When the darkness nearly swallowed my gentle friend last March 14th, it was dawn. The light may have been emerging, but not with any triumphant blast. The sun labored in its rising.
Drinking coffee in the kitchen in the quiet house, I did not expect a phone call at that hour. I’ve gone back to that moment many times, contemplating how I was sitting in a peaceful home while my gentle friend labored in his rising to escape angry fists.
The news jolted me from sleepy morning thoughts. Adrenaline raced through my body, compelling me to go to my friend and those tending to his hurting body. I knew not what to do or think, but I did know that I needed to bear witness to the tragedy – to name that this gentle friend deserved a steady stream of kindness, not a sudden assault.
I started swimming laps last fall, an act of humility as I transitioned out of congregational ministry. I humbled myself before our kids’ swim teacher, and I learned the freestyle stroke. I’m not very good at it, though I can now last 45 minutes in the pool before getting out to bow in awe before all the swimmers who lap me.
I’ve found that the pool is the best place for prayer, getting my mind off of worries and keeping my eyes locked on the black line on the bottom of the pool. I’m finding that I believe best when I’m in the water.
One of my worn-out phrases in prayer is an affirmation: This is a resurrection story. Dr. Curtis Freeman once reminded me of this good news when thick in my research on traumatizing theology. The phrase became my favorite swimming prayer when another Curtis came into my life – a lifeguard who corrected me for poor form (an exercise in humility, to say the least)
I roll the phrase around my soul as I swim, “This is a resurrection story.” I bring to mind people, places, and situations, and I speak the blessing over them: This is a resurrection story.
When I met my gentle friend for lunch last month, we talked about the upcoming first anniversary of that awful dawn. I shared how I pray for him while I swim. He is a resurrection story. Darkness threatened to take his life, but evil intent has not had the last word. I’m not sure I’ll ever get over how grateful I am for this fact.
I resent how resurrection stories begin at dawn. Were I in charge of the cosmos, I would want all resurrection stories to be possible without uncertainty or threat.

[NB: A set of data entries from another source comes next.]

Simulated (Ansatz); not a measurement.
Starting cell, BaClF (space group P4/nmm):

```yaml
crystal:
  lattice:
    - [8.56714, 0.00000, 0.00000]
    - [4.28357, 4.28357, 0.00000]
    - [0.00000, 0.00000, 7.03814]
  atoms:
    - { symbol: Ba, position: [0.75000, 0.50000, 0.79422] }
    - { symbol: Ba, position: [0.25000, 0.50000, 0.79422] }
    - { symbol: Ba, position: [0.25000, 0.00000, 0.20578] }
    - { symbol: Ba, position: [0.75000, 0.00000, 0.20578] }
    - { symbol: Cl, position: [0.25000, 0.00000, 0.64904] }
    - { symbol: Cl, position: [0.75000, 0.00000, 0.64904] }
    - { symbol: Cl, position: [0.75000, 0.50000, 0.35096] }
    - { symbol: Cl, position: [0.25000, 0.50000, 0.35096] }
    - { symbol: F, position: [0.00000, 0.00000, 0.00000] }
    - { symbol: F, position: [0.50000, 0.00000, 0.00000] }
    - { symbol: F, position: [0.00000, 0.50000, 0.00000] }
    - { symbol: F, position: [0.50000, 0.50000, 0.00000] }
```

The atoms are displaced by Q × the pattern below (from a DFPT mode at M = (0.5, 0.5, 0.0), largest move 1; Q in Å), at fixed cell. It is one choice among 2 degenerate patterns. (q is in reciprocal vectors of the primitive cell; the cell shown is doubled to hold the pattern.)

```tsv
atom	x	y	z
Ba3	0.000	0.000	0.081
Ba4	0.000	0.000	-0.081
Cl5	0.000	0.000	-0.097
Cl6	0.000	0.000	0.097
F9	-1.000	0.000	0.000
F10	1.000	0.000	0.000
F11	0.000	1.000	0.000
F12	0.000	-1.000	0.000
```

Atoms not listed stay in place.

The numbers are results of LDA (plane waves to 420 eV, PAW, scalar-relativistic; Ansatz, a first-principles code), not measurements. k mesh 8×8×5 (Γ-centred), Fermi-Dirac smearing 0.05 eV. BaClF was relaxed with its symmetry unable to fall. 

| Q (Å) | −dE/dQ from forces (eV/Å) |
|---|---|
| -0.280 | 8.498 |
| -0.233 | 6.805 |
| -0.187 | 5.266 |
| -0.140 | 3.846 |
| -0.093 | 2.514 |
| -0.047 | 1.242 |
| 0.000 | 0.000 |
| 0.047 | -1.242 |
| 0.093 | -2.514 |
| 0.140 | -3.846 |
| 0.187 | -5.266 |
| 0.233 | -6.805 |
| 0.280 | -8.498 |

But when I’m courageous enough to follow the path all the way from the start of the day (when all feels lost) to the finish (when all feels found), I marvel that Resilience is our Maker’s fingerprint forged deep down in our souls.
Bruised skin heals.
Bones regain their strength.
Light shines beautifully through stained glass.
We journey onward from dawn to dusk because this is a resurrection story.